Last call for feedback on Draft Kota Kinabalu Local Plan 2020

23rd December 2011 will be the last day for the public, especially land owners in the city of Kota Kinabalu to provide feedback on the Draft Kota Kinabalu Local Plan 2020 drawn up for Kota Kinabalu City Hall by A.I.A.

Consortium Consultancy will guide future city planning to make Kota Kinabalu one of the most lively, vibrant and livable cities in the region. 

You can still provide feedback on any matters with regards to the development in the city of Kota Kinabalu which affects you or your property, neighbourhood like laws and regulations, drainage and public transportation to be called to the attention of the authorities.

If political representatives for Inanam, Likas, Api-Api, Luyang, Tanjung Aru and Kepayan constituencies did not send out notifications to the public about the option to air your property grouses, they may make way to the first floor of the Kota Kinabalu City Hall where a room is provided for the public to browse through the Draft Kota Kinabalu Local Plan 2020 in English and register their comments, woes and suggestions on feedback forms provided.

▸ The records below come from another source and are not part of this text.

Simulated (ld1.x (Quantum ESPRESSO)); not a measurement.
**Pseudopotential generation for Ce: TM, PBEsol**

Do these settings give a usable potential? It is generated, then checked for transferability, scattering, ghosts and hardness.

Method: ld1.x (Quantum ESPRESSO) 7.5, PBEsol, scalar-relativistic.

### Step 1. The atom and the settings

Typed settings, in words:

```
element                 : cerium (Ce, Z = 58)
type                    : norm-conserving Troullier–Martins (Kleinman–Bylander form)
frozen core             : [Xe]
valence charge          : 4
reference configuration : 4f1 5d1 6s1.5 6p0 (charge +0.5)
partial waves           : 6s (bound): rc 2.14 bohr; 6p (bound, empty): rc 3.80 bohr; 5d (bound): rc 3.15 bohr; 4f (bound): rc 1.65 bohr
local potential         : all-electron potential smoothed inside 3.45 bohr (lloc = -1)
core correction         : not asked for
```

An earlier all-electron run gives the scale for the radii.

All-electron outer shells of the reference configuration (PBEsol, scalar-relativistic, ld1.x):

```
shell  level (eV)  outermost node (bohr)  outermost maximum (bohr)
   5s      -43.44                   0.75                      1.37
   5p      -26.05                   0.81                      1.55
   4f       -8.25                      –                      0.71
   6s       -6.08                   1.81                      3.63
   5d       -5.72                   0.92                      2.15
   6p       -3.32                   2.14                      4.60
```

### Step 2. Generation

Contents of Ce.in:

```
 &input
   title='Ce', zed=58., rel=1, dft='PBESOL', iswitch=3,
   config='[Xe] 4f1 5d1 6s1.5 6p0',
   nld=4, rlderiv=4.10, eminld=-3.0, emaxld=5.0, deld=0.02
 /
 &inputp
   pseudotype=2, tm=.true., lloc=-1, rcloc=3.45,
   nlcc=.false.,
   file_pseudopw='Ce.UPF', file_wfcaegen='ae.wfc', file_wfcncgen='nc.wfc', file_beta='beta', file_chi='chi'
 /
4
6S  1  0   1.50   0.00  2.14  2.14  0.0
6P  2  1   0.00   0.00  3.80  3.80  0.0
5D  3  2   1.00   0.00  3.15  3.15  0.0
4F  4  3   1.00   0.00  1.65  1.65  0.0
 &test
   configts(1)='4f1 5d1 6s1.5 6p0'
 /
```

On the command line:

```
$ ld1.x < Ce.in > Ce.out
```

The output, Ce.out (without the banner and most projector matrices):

The Town and Country Planning Ordinance (Sabah Cap 141) requires every local authority in Sabah to prepare a Town Planning Scheme or Local Plans for the whole area under its jurisdiction.

However not every local authority in Sabah has a comprehensive Local Plan.

Every local authority is also required to consult and to give any person or public body affected by the plan the opportunity to comment on or object to anything in the Local Plans.

Local plan public consultation is required under section 7 of the Sabah Town and Country Planning Ordinance (Sabah Cap 141).

The public is required to be notified once prior to and also on the preparation of the draft local plan under Section 7(1), Regulation [Section 5] Section 6) of the Sabah Town and Country Planning Ordinance (Sabah Cap 141).

Any member of the public is allowed to submit written objection to any matter in the draft local plan under Section 7 (1), (2), and (3).

Any member of the public who submitted a written objection within the prescribed period for the draft local plan is allowed to be heard at a hearing to be arranged by the local authority under Section 7 (4).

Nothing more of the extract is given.